Small capitalization-weighted exchange traded funds underperformed their large-cap peers this year but could lead next year as the U.S. economy continues to expand.
The iShares Russell 2000 ETF (NYSEArca: IWM) has increased 0.4% year-to-date, while the S&P 500 index is up 10.5%. [Small-Cap ETFs Pick Up Speed Ahead Of Seasonally Strong Period]
Despite another strong year for the U.S. economy, small-capitalization stocks are falling behind after the overly optimistic bets in 2013 and a structural bias toward smaller stocks, reports Stephen Foley for Financial Times.
Going into 2014, many chased strong performance in small-cap strategies, driving up valuations, but Russell 2000 companies actually saw earnings fall last year. Consequently, valuations were stretched coming into 2014.
For instance, small-caps’ 12-month forward price-to-earnings multiple was at around 19.6 at the beginning of the year, or a 27% premium to the S&P 500, according to Neuberger Berman. Currently, IWM shows a 20.9 P/E, compared to the S&P 500’s 17.4 P/E, with the valuation premium now back in line with historical norms. Nevertheless, small-caps have historically traded higher than their larger counterparts.

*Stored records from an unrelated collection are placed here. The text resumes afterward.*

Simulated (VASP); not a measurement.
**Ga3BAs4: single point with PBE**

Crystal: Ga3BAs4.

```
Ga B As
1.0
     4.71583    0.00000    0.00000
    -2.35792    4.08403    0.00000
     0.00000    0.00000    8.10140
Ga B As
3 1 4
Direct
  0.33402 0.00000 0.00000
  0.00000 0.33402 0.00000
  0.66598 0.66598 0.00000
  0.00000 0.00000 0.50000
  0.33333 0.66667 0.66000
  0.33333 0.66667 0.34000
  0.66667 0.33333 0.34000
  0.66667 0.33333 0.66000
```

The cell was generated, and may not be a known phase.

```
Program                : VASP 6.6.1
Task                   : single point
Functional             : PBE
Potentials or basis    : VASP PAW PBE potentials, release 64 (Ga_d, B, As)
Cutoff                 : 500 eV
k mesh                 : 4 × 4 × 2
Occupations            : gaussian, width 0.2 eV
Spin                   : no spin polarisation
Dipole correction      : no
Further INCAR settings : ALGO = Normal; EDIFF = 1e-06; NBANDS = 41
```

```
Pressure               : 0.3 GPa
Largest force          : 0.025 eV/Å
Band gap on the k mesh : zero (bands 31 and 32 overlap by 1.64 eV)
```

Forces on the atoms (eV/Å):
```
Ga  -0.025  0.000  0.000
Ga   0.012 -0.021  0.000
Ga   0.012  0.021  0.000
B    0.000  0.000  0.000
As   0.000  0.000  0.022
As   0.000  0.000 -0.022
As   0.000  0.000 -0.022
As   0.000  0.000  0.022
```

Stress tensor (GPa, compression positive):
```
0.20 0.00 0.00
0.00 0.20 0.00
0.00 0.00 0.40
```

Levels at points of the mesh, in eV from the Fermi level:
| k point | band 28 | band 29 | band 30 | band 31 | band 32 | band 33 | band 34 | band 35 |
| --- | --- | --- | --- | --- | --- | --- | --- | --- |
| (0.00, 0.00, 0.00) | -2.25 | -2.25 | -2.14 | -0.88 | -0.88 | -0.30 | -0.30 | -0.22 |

Looking forward to 2015, the environment may look more favorable for small-cap stocks. Smaller companies have been increasing capital expenditures, which would allow them to capitalize off an expanding economy. Small-caps are also raising cash returns to shareholders. Additionally, small-capitalization stocks are more likely to benefit from merger and acquisition activity.